Does my 1931 Act company have a requirement to prepare accounts ?

Yes, under the 1931-2004 Act the accounting requirements are quite prescriptive – see Part 1 of the 1982 Act. Basically a company needs to prepare accounts under “generally accepted accounting principles or practice which is defined as UK GAAP / US GAAP or IFRS.

Does my Company require an Audit ?

Not necessarily….the Companies Act 1931 Companies (Audit Exemption) Regulations 2007 permits private companies to be exempt from Audit, subject to the following conditions:- (a) Agreement by 100% of the members and (b) at least two of the following three conditions being met: (i) turnover <£5.6m (ii) Balance sheet total <£2.8m (iii) <50 employees. Usually the audit exemption is included within the Articles.

Does my company need to hold an Annual General Meetings (‘AGM’) ?

Generally, yes see s111 of the 1931 Act which says, an AGM shall be held within 18 months of incorporation of the Company and then at least in every calendar year but not more than 15 months after the previous one.

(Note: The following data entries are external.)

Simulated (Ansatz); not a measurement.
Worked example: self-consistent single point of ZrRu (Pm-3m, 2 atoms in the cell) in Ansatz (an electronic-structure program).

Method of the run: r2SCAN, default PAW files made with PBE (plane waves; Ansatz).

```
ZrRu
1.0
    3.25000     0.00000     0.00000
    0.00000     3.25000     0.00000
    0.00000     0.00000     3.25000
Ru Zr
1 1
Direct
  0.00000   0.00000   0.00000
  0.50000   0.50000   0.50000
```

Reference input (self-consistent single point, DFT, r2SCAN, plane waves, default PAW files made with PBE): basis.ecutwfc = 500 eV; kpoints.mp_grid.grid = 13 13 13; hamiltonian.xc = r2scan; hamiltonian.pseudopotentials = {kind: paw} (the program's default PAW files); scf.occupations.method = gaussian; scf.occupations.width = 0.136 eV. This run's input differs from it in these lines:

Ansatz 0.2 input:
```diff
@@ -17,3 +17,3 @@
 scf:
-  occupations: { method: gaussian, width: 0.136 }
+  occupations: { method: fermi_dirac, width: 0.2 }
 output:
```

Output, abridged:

However, The Companies Act 1931 (Dispensation for Private Companies) (Annual General Meeting) Regulations 2010 permits private company to elect, via special resolution, to be dispensed from the requirement to hold annual general meetings.

How can the shareholders remove a Director ?

Notwithstanding anything in the Articles or any other agreements, s141A of the 1931 Act permits the shareholders to remove a director by the passing of a Special Resolution. 


It’s still a pretty awkward process as notice for the meeting can’t be waived – even if all the shareholders agree and the director has a right to speak at the meeting.

What information is my company required to show on its letterheads and in Email correspondence ?

s94A & s144 of the 1931 Act requires that the following information is included within a business letter: (a) Company number and that it is registered in the Isle of Man (b) Registered office address (c) If the Company is a limited company that has been granted a licence omit the word Limited from its name (eg a Charity) then it must state that it is a limited company. (d) If the Company states its share capital,  it must state the ‘paid up’ amount. (e) The names of each of the directors of the Company – and in certain limited cases their former names (if any). Note – Nationalities of directors are no longer required to be shown on letterheads.

What are the requirements for the company to validly execute official documents such as deeds on behalf of the Company ?

See s29A of Companies Act 1931. Some latitude has been introduced but the most sensible option is to have documents executed by two directors or director and the company secretary as per s29A(4).

Can I Re-register my 1931 Act Company as 2006 Act Company.

Yes, you can ! s16A allows a 1931 Act company to re-register under the 2006 Act. The process is straightforward and inexpensive.

How do I dissolve my 1931 Act Company ?

Solvent companies, which have ceased to operate and are no longer required may apply to be removed from the register by making an application to the Registrar of Companies pursuant to s273a of Companies Act 1931.

 Alternatively, a liquidator can be appointed and a liquidation performed. Generally the s273 process is preferred as it’s far more straightforward and much less expensive.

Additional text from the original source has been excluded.